Sir Richard Branson to blast himself into space 'in months' after training as an astronaut
'We're talking about months not years – so it's close. There are exciting times ahead,' says billionaire entrepeneur
Sir Richard Branson has revealed he is training to become an astronaut, saying he expects to be launched into space within months.
The Virgin boss is trying to get Virgin Galactic – the commercial space travel company he founded – off the ground, and is eager to be one of the first space tourists.
“We’re talking about months not years – so it’s close. There are exciting times ahead,” the 67-year-old billionaire told BBC Radio 4’s You And Yours, to be broadcast on Monday.
“I’m going for astronaut training, I’m going for fitness training, centrifuge and other training so that my body will hopefully cope well when I go to space.”
Sir Richard, tech titan Elon Musk and Amazon boss Jeff Bezos are fronting the charge in commercial space travel as they race to become the first to catapult tourists into space.

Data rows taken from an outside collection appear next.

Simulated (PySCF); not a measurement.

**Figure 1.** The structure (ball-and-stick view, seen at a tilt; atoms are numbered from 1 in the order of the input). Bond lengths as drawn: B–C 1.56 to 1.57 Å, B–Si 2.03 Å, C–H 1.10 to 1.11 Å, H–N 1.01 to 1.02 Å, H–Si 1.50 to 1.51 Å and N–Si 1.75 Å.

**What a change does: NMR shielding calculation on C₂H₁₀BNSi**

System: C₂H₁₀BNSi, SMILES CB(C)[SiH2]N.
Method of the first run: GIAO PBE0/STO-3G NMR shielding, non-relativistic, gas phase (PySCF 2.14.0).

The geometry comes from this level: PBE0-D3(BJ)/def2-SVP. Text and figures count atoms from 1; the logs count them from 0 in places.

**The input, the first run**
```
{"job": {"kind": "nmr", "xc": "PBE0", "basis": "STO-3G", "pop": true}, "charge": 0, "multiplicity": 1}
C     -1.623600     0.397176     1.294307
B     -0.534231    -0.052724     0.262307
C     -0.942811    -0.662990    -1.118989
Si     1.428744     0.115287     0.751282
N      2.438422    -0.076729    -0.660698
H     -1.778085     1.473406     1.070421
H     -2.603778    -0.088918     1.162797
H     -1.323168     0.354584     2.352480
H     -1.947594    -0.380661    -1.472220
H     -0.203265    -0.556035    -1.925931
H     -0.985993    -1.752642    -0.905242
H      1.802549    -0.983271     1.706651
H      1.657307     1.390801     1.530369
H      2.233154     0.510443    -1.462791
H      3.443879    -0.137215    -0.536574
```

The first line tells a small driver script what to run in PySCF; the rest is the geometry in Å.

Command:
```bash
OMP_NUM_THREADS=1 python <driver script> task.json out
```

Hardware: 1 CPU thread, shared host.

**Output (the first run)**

While Sir Richard believes Musk is “doing fantastically well” managing to transport cargo into space and building bigger and bigger rockets, he suggests the real struggle is between the Virgin boss and Mr Bezos.
“I think we’re both [Sir Richard and Mr Bezos] neck and neck as to who will put people into space first. Ultimately we have to do it safely. It’s more a race with ourselves to make sure we have the craft that are safe to put people up there.”
The entrepreneur is keen to be one of those first space tourists.
He said his astronaut training had gone well so far, revealing he has managed to build his fitness up by playing tennis four times a day.
“Instead of doing one set of tennis every morning and every evening I’m doing two sets. I’m going kiting and biking, doing whatever it takes to make me as fit as possible.”
The Virgin founder is also taking part in demanding centrifuge training, which recreates the pressures the human body undergoes during space flight.
All astronauts are forced to go through G-force training, which mimics the experience of take-off and travel through the Earth’s atmosphere.
Sir Richard added: “If you’re going to really enjoy the experience, the fitter you can be the better”.
Earlier this year Virgin Galactic accomplished a supersonic test flight of its SpaceShipTwo passenger rocket ship.
It was the first return to the air for the company since a crash in the Californian desert in 2014 which saw one pilot killed and another injured.